Here is one last scenario. You’re putting in new countertops in your kitchen. You like both granite and concrete but want to make the green choice. Granite is a natural material so that would seem to make it green. Depending on where you live, granite may also be a local material. If there’s a granite quarry nearby, that is certainly greener than importing a material from another state or country. But what if you live in a place that has to import it? The distance a material travels to get to its destination must be factored in-e.g., the amount of fuel it takes to deliver it. Also, though granite is abundant, it is ultimately a finite source. It’s extremely popular, so the more people use it, the faster the resource will go away. In July 2008 the New York Times reported that granite gives off radiation. Is it enough to be a threat to your health? Who can be sure. (How a material affects your health is also part of what makes it green . . . or not green.) Let’s look at concrete. When you hire a concrete contractor, they’re making their own concrete, which means it’s inherently local. That’s a good thing. But concrete has one of the highest amounts of embodied energy of any material-that is, the total amount of energy it takes to make concrete (versus, say, extracting granite). It just so happens that concrete is much higher than many other materials. High energy use to make a product is not so green. However, concrete is extremely durable so it will last a long, long time. You can plan to keep your concrete counters for twenty years; if you break down that energy cost over those twenty years, it doesn’t seem so high after all. Like the flooring example above, you will also be factoring in aesthetics.
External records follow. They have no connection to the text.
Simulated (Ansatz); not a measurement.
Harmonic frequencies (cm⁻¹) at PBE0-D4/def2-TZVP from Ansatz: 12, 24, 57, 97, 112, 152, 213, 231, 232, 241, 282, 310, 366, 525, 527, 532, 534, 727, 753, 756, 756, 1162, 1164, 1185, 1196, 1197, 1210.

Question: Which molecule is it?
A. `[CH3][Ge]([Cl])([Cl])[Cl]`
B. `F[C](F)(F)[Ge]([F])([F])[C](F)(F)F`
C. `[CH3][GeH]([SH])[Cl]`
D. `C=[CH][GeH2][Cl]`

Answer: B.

Feeling frustrated at this point? Feeling like going green is too hard? Wondering how you could possibly make all these choices? The truth is that we all make decisions based on whatever information we have at the moment, so this is nothing new. We do this all the time. In addition, if you consider your priorities, you will find that you most likely have a preference here as well. For some people, saving money right now is the higher priority than keeping a usable product until the end of its life. Often times, getting materials locally is the highest priority over something that has to be imported.
Hopefully someday soon, there will be an online calculator where you plug in all the variables and it tells you which choice is the greenest. This will be a complicated calculator, factoring in such things as sustainability of the product, how far it has to travel to its final destination, cost to buy, cost to use, energy expended, and so on. Until then, you’re on your own. You can rest easy, though, because now that you’ve decided to go green, you’re choosing among green options anyway! Any decision you make will be helping you and the environment. And that’s a good thing.
Good luck and kudos for going green!